Northern Ireland’s public transport network “in jeopardy,” says DfI official

Posted: 20 February 2020 |

An official from the Department for Infrastructure has warned that, without further funding provided to Translink, the future of Northern Ireland’s public transport is uncertain.

Northern Ireland's public transport network "in jeopardy," says DfI official

John McGrath, from the Department for Infrastructure, warned a Stormont committee (parliament) that the viability of Translink is “in jeopardy” and “imminent and serious collapse” of Northern Ireland’s public transport network is looming. The department is Translink’s source of capital funding, and is said to be one of its main sources of revenue income.

In line with savings and budget cuts made by the Department for Regional Development across the nation, the annual subsidy provided to Translink for the public transport network was reduced by approximately £13 million in 2015/16, and Translink is thought to have struggled to recover ever since. McGrath explained that, although Translink had managed till now using reserve funding, it is now “running out of options.”

If no further investment is provided to Translink, the company will face going into 2021 with a deficit of approximately £28 million, McGrath warned.

“I doubt there are the savings there to balance the books and yet run the network,” he said.

McGrath also told the committee that the department estimated that it needs about £800 million in the next financial year to cover its existing commitments, adding that future pledges contained in the New Decade, New Approach deal would require “an awful lot more.”

“Due to the low level of subsidy for transport over the past number of years, Translink have indicated that they have drained their reserves and cannot continue to provide the current bus and rail services with the current level of public subsidy. Public transport enables the community to get to work and to school. It is also important in avoiding social isolation and in fighting climate change,” said Ulster Unionist MLA, Roy Beggs.

“The Northern Ireland Executive must ensure that essential public transport services continue to be provided.”

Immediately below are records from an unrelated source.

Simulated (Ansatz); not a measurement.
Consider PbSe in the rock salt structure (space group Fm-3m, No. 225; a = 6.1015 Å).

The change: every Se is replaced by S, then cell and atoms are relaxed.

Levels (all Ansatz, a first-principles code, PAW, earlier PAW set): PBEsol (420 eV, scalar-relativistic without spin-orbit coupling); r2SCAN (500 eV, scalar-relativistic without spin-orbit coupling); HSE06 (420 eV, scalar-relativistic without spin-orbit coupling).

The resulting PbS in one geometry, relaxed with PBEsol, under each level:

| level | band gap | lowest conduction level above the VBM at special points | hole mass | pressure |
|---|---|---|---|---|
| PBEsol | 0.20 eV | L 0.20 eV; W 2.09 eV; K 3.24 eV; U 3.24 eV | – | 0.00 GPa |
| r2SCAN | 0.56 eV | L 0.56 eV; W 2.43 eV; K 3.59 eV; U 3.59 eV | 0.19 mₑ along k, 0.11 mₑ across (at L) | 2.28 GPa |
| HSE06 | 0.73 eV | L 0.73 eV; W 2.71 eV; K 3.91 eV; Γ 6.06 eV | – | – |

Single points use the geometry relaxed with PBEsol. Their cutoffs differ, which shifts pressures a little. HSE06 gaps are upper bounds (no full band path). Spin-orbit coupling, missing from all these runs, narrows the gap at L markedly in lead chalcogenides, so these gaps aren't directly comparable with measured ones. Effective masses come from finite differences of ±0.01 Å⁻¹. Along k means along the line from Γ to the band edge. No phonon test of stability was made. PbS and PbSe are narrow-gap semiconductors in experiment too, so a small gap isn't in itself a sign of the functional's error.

“Translink will continue to work with DfI to ensure sustained levels of public service obligation and concessionary fares funding going forward to maintain high quality public transport,” a Translink spokesperson said.

“Sustainable public transport is central to the daily lives of many people in Northern Ireland and is essential to the social, economic and environmental wellbeing of the region, supporting the programme for government vision and the goal of zero carbon transport.”